Wednesday, June 29, 2005

Nothing Profound

Does any writer ever read over her (or his) own stuff and think it sounds professional? I mean, I sit down and read a good book - perhaps one I've designated a keeper - and I worry that I'll never write that good. Sure enough, when I go back and read over my own efforts they seem sadly amateurish. It's very discouraging. I keep wondering what the secret is. How did that particular author make her characters come alive and how did she craft her story such that I can't put the book down? What's the magic key that I need so my writing does the same?

I know it's all about practice, but the problem is, I have never been able to read my own work and not thought it lacking. I'm not one of those people who moan "I'm no good! I suck!!" just to hear other people say "Oh, no! You're wonderful!!" I have a healthy level of confidence; there are many books I've read where I've known I could do it better. When I say that rereading my stuff is discouraging, I'm not fishing for compliments.

So I turn to the rules. You know, those rules of writing - take out the "thats" and remove as many adverbs as possible and don't use any speech tag other than "said". I look at every sentence to see if I'm telling when I should be showing (usually that's the problem).

Except I hate the rules. Loathe them. I understand where they came from and why they are good ideas in a basic way. But reading Allison's recent post about The Rules gave my heart a big lift. I love it when such ideas are dismissed and once again I'm encouraged to just write, damn it.

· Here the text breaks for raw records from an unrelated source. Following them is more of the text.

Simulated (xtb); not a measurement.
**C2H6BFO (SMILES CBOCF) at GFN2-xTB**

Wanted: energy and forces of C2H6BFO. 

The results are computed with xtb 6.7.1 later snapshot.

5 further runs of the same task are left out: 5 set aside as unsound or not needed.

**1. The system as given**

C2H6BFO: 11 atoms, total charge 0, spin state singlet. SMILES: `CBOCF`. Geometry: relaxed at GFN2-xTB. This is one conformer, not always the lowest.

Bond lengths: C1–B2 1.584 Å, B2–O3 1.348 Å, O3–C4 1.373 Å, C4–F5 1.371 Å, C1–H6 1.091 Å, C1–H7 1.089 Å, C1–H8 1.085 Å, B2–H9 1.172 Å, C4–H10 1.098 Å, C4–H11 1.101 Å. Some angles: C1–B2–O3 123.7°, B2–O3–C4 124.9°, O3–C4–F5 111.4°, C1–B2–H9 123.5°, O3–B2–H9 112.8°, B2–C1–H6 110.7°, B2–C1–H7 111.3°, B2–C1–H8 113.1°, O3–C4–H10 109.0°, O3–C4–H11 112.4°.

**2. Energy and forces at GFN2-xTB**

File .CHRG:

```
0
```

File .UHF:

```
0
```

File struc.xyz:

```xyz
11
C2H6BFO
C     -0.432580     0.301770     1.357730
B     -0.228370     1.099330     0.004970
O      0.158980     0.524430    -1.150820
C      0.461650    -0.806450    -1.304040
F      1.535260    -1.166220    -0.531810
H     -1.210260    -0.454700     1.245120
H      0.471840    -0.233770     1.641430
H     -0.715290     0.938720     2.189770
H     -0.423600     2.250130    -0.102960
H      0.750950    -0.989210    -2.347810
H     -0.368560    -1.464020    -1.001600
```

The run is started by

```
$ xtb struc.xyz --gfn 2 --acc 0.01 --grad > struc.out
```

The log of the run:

This isn't really going anywhere profound. Sorry. Just allowing some self-doubt to leak out hoping it'll stop festering in my brain. Tracy Sprayberry had one of those what am I doing posts the other day and I found myself nodding along with every word I read. And since it made me feel a whole lot better seeing that I'm not the only one who feels the way I do, I figure maybe this bit will show someone else that she is not alone.